Honestly, even in 90+ degree weather, it is worth turning your oven on for these babies.
THE BEST ROASTED CHICKEN from Thomas Keller’s Roast Chicken
- Prep Time: 10-15 min
- Cook & Rest Time: 75 -105 min
INGREDIENTS
- roasting chicken (3-5lb, get the best quality you can afford, especially if you are going to make chicken soup with the carcasses)
- sea salt
- black pepper
- 4′ cooking twine
- chopped fresh thyme (optional)
DIRECTIONS
- Pre-heat your oven to 450°F.
- Pull out the pan you are going to roast the chicken in. (A lot of juices will collect at the bottom, so I recommend something at least 3″ deep.) Place a single layer of paper towels across the bottom of the pan so the towels hang over about 18″ on either side. Pull out a few more paper towels and place off to the side, but within arm’s reach. Cut a 4′ piece of twine and put it somewhere that is easily accessible with chicken covered hands. (You may want to open and check out the Visual Guide to Trussing a Chicken if you don’t know how to properly truss.) Put about 2 Tbsp of sea salt in a small bowl and about 1 Tbsp of pepper in another.
- Ready to touch the chicken? Great. Remove the innards. Either save for something else or discard. Your choice.
- Rinse the chicken inside and out and then place in the pan on top of the paper towels. Cover the chicken with the draping paper towels. Now, grab the paper towels you placed off to the side and shove them into the chicken cavity. Start drying the sucker inside and out as best as you can. You want a super dry chicken. Keller’s theory is that the drier the uncooked chicken, the juicer the cooked chicken (less steam = drier heat). When that chicken is good and dry, throw out the paper towels.
- Salt and pepper the cavity.
- Grab your twine and truss your bird.
- Salt the entire outside of the chicken with about 1 Tbsp of sea salt. You want to be able to see the salt crystals. This will make for a lovely crispy skin.

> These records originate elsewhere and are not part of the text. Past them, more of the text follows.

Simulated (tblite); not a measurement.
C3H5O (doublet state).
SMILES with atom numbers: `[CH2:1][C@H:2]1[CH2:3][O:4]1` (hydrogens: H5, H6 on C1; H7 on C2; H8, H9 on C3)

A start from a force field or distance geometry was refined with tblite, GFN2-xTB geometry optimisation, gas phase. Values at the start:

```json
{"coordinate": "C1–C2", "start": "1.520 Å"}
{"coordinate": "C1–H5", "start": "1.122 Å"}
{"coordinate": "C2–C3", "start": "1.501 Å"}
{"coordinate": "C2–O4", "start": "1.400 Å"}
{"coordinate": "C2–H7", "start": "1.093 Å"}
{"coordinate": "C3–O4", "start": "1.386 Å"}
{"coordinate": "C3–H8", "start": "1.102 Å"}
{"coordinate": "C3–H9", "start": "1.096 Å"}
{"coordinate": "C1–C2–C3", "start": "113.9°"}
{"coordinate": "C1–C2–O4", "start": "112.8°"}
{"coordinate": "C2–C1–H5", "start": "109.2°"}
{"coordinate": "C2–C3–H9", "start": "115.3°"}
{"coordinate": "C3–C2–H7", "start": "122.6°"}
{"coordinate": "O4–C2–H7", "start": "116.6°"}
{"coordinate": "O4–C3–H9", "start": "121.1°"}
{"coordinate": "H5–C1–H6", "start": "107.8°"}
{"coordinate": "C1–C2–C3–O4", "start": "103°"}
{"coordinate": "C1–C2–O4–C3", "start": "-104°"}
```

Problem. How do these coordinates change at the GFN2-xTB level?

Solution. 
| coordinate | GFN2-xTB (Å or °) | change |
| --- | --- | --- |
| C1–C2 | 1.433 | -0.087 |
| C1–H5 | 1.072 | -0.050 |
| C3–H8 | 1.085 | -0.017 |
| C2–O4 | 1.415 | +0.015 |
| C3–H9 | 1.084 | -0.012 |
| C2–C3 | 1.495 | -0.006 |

- Pepper the entire outside to taste and set the chicken breast side up in the pan.
- Wash your hands.
- Place chicken in the preheated oven and leave to cook until done which is usually about 60-90 minutes, checking the thigh with a meat thermometer in 5 to 10 minute intervals after 60 minutes. You want a reading over 160°F. (I do two 4lb birds and it takes me 80 minutes. After you cook it once, you can use that cooking time for future reference and forgo the multiple readings.)
It will look dry when you first pull it out of the oven. Don’t worry. This is perfectly normal. You are doing just fine.
A close up after pulling from the oven, but before basting.
- Pull from the oven, add the thyme to the bottom of the pan (if you are using it), and baste the chicken for two minutes with the juices that have gathered at the bottom of the pan, tilting the pan at first to gather the first juices as they are released if necessary.
- Let the chicken rest for 15 minutes. Remove the twine. Carve.
- Serve with a side salad or veggie. Keller recommends slathering with butter or serving with a side of dijon. I simply top off the carved chicken with the pan juices. I don’t think it needs much else.
DON’T DISCARD THE CARCASS OR THE PAN JUICES!!!!
Save the carcass for chicken soup. If you aren’t going to make the soup in the next day or two, place the carcasses (pick them clean of meat first and save separately) in a freezer safe container and freeze until you have 10 minutes to put the crock pot soup together (recipe coming as soon as I can post it!).
Save the pan juices. Normally, I use a spatula to get out every last bit of goodness and store in a small glass container, taking out a spoonful or two within the next 4 days to add to the reheated chicken or to amp up the flavor of a Quick & Healthy Toddler Meal. You can also freeze smaller servings in ice cube trays if you don’t think you will use it all within the 4 day window.